Despite all the criticism of Miami's reputation for casual basketball fans, the NBA lockout will not drive fans away from the Miami HEAT next season.
Hot Hot Hoops blogger Danny Martinez tweeted that the NBA lockout would cost the Miami HEAT their casual fans next season after it was announced the NBA sued the National Basketball Players Association, naming James Jones and other NBPA executive members as defendants in the suit. Martinez supported this argument by tweeting that he saw the fans' interest level in the HEAT drop over the course of last season.
Based on the television ratings, that may be true.
Sun Sports averaged a 5.4 TV rating for HEAT games after the first two months of the season, with the ratings rising from 4.6 in November to 6.1 in December, according to this Dave Hyde column. After January, the Sun Sports TV ratings still held at 5.4, according to the Sports Business Journal. The SBJ reported the HEAT ended the season with an average TV rating of 4.9.
It does seem that some of the audience tuned out the second half of the season. The 4.9 TV rating was still double for the 2009-10 season so perhaps the first half numbers were artificially inflated from all the hype surrounding the team. Or maybe fans became disenchanted with the HEAT when they weren't winning 21 of 22 games.
A slight decline in TV ratings for the second half of the season does not mean that casual fans won't be interested in the HEAT after the lockout. The conventional wisdom that strikes and lockouts reduce fan interest was exposed as a myth in the Wages of Wins by sports economists David Berri, Martin Schmidt and Stacey Brooks. Their analysis showed that lockouts or strikes that result in games not being played have no statistically significant impact on attendance.
The sports economists illustrated this point in the book with a graph of NBA attendance from 1955 to 2007 that showed no decline after the 1999 lockout.

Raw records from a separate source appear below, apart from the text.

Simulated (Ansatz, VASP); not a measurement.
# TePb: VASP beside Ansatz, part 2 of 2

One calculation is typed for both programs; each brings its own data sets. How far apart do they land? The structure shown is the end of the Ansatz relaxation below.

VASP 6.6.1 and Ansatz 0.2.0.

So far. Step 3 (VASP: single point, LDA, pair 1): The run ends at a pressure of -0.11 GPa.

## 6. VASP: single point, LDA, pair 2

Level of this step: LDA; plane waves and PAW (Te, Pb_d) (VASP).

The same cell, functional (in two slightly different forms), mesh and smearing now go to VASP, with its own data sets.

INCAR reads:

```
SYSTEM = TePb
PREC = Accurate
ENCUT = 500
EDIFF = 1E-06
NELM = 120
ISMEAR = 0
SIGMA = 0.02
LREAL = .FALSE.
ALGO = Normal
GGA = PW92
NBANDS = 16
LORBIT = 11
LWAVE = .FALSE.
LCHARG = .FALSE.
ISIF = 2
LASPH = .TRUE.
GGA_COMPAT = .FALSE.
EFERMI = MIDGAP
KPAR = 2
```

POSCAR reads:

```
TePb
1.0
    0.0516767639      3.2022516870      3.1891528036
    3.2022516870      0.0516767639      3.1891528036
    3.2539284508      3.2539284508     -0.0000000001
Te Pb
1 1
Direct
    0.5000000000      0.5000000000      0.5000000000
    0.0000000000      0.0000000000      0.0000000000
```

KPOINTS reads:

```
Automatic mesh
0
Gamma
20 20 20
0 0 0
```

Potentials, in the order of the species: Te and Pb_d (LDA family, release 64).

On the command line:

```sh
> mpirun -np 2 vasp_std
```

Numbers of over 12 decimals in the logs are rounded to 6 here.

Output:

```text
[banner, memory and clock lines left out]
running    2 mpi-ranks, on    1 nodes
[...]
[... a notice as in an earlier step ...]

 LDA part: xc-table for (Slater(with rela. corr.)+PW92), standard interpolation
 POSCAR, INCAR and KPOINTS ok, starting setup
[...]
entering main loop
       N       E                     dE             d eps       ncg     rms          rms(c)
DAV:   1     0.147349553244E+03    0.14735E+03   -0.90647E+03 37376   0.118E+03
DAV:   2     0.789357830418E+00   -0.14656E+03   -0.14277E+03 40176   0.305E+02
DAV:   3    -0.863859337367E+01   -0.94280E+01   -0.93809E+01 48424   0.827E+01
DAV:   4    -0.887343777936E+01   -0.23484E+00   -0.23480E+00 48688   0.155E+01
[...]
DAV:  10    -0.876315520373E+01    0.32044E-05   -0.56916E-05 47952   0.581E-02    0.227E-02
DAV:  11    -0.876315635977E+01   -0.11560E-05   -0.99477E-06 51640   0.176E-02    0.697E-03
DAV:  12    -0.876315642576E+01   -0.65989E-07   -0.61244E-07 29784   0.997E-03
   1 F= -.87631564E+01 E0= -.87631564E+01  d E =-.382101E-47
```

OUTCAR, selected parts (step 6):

The HEAT drew more fans per game after the 1999 lockout than they did before. Since the current HEAT roster with Dwyane Wade, LeBron James and Chris Bosh is much more interesting than those teams from the late 1990s and early 2000s led by Alonzo Mourning, don't expect the fan interest do drop off just because there's a lockout.
The ability to maintain fan interest despite a lockout is one of the reasons owners use lockouts in North American sports so often. They know the fans aren't going anywhere. Fans like to think their opinions should matter to owners and players in professional sports but at the end of the day, you're only a customer.